August is Julian Mitchell's adaptation of Anton Chekhov’s Uncle Vanya, transplanted from the thick birch forests of Russia to the more familiar world of North Wales in the 1890s. By clearing away the dachas, samovars and confusing patronymics Julian Mitchell lifts the veil of ‘foreignness’ from Chekhov’s masterpiece and reveals the universal qualities of the play and its characters. Directed by, and starring, Anthony Hopkins, with Leslie Philips, August was premiered at Theatr Clwyd, Mold, in 1994 and made into a film the following year. (Cast 5+m, 4+f)
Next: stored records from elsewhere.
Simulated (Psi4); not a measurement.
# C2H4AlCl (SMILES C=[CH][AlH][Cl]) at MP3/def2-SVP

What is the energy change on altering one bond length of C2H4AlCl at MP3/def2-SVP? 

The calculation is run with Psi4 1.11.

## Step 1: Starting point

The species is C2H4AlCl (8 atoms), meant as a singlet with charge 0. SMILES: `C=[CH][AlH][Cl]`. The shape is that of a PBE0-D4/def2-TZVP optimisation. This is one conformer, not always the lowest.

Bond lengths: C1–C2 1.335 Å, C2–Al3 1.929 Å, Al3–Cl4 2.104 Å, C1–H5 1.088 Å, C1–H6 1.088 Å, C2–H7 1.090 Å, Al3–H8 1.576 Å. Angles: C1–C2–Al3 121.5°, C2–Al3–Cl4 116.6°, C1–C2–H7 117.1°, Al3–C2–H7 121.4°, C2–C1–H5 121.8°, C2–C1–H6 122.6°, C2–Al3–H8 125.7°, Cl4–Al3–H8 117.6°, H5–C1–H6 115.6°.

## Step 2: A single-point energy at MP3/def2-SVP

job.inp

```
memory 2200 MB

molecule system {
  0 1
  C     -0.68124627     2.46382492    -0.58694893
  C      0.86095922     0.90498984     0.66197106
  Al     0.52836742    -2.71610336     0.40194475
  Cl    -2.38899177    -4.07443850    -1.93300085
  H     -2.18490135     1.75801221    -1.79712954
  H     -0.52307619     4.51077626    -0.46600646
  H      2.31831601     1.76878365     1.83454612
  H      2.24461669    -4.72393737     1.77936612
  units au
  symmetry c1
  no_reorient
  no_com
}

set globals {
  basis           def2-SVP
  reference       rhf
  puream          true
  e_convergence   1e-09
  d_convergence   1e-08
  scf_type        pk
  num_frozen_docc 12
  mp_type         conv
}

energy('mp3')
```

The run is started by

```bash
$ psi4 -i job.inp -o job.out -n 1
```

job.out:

“Mitchell’s translation to Wales is a sharp-edged little joke that’s wittily, consistently sustained.”
~
Robin Thornber, The Guardian

“There can be few greater tributes to the universality of Chekhov’s writing than this brilliant and apparently effortless transplant of his world, his yearning, half-blind characters, their isolation, their semi-articulate feelings and futile violence, into an entirely different culture.”
~
John Peter, The Sunday Times

“[Mitchell’s] English version (with fragments of Welsh) is eminently actable and distinctively captures Chekhov’s extraordinary mixture of wild humour and stabbing heartache.”
~ Charles Spencer, Daily Telegraph

 


Anton Chekhov
Ivanov

Ivanov was Anton Chekhov’s first full-length play. When it was premiered in Moscow in 1887 it was given a mixed reception but a revised version presented in St. Petersburg in 1889, was triumphantly received. Now, 100 years later, Ronald Harwood offers a version which strikes a chord with modern audiences, for the play offers many familiar Chekhovian characters and themes: a hero in need of salvation, an honest but self-righteous doctor, a heroine in a stale marriage, and a young woman offering love that is rejected - all against a background of obsession with money, property and family obligations. It is, perhaps, Chekhov's most underrated work.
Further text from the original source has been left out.